Price Tower Arts Center Curator of Collections and Exhibitions, Scott W. Perkins, adds, “Greta Magnusson Grossman was a woman who approached design using machine-made materials and natural ones and blended them with practical functionality for her clients. We hope through this exhibition of her work, visitors will rediscover her contributions to architecture and design and be inspired to learn more about the importance of design in our everyday lives.”
 
In the 1940s and 1950s Greta Magnusson Grossman designed two of her most iconic products, the Grasshopper floor lamp and the Cobra floor and table lamps. Her Grasshopper lamp which had a tripod stand and an aluminum bullet shaped hood mounted on a flexible arm became widely imitated during this time. The Cobra lamp also received critical acclaim and went on to win the Good Design award in 1950 and was exhibited at the Good Design Show at the Museum of Modern Art in New York City.
 
In addition to her furniture designs for companies like Barker Brothers, Glenn of California, Sherman Bertram, Martin/Brattrud and Modern Line, Greta Magnusson Grossman is also remembered for the spectacular architecture of the homes she designed. During her career, Grossman designed 16 homes; 14 in California, 1 in San Francisco and 1 in her native Sweden.
 
Grossman was as unique in her architectural designs as she was in her furniture designs creating breathtaking homes that have stood the test of time. Her homes were often situated on the sides of a hill or canyon with the aid of stilts and similar to her furniture designs the homes were smaller than those of her contemporaries, often less than 1,500 square feet in size. In these homes Greta Magnusson Grossman employed curtain walls of glass and free-flowing floor plans to take advantage of the views from their hilltop locations.
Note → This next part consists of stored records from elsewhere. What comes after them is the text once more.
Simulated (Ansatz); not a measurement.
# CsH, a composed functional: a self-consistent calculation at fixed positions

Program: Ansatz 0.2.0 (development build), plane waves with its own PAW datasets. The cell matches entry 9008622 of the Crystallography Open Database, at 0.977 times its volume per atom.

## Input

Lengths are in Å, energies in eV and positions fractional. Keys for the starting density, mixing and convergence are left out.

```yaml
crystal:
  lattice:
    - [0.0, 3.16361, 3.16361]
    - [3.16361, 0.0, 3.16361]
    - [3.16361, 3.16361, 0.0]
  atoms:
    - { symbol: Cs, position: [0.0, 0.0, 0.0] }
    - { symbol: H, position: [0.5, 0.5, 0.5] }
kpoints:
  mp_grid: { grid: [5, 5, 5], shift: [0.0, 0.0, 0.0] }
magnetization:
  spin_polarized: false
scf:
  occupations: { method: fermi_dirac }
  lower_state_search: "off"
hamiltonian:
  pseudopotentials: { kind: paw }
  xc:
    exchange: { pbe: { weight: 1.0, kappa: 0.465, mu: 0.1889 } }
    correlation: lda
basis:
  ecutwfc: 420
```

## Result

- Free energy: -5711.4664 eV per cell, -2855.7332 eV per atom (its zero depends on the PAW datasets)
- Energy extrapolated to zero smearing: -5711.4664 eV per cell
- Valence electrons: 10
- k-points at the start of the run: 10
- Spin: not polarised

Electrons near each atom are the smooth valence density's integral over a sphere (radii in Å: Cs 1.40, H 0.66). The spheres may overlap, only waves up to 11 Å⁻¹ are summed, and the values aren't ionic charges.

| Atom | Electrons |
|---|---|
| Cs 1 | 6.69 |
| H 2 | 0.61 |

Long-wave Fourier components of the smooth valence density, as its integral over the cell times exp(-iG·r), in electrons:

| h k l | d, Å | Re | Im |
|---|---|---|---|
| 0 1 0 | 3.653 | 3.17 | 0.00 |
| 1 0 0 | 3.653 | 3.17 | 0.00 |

Her work was recognized throughout her career in American, British, French, Italian, Dutch, German, Polish and Swedish magazines and newspapers and in museums such as The National Museum (Stockholm, Sweden), Röhsska Museet (Gothenburg, Sweden), Museum of Modern Art (New York, United States), Museum of Industry and Science (Chicago, United States) and the de Young Museum (San Francisco, United States). She retired from design in the late 1960s and quietly vanished from history books until only recently.
 
The Price Tower Arts Center showing of this exhibition has been organized by Scott W. Perkins, curator of collections and exhibitions. The exhibition organization and related catalogue are a joint venture between Arkitekturmuseet, the Swedish Museum of Architecture, Stockholm, and R 20th Century Gallery, New York. The theme and content were developed by Evan Snyderman of R 20th Century Gallery and Karin Åberg Waern, curator, Arkitekturmuseet. This exhibition is made possible at Price Tower Arts Center in part by Arkitekturmuseet, The Swedish Council of America, ConocoPhillips, Bank of Oklahoma, the Oklahoma Arts Council and the National Endowment for the Arts.
 
The exhibition opened at the Swedish Museum of Architecture on February 9, 2010 and was on display until May 16, 2010. After its initial appearance in the United States at Price Tower Arts Center, it will go on to travel to the Pasadena Museum of California Art in October 2012.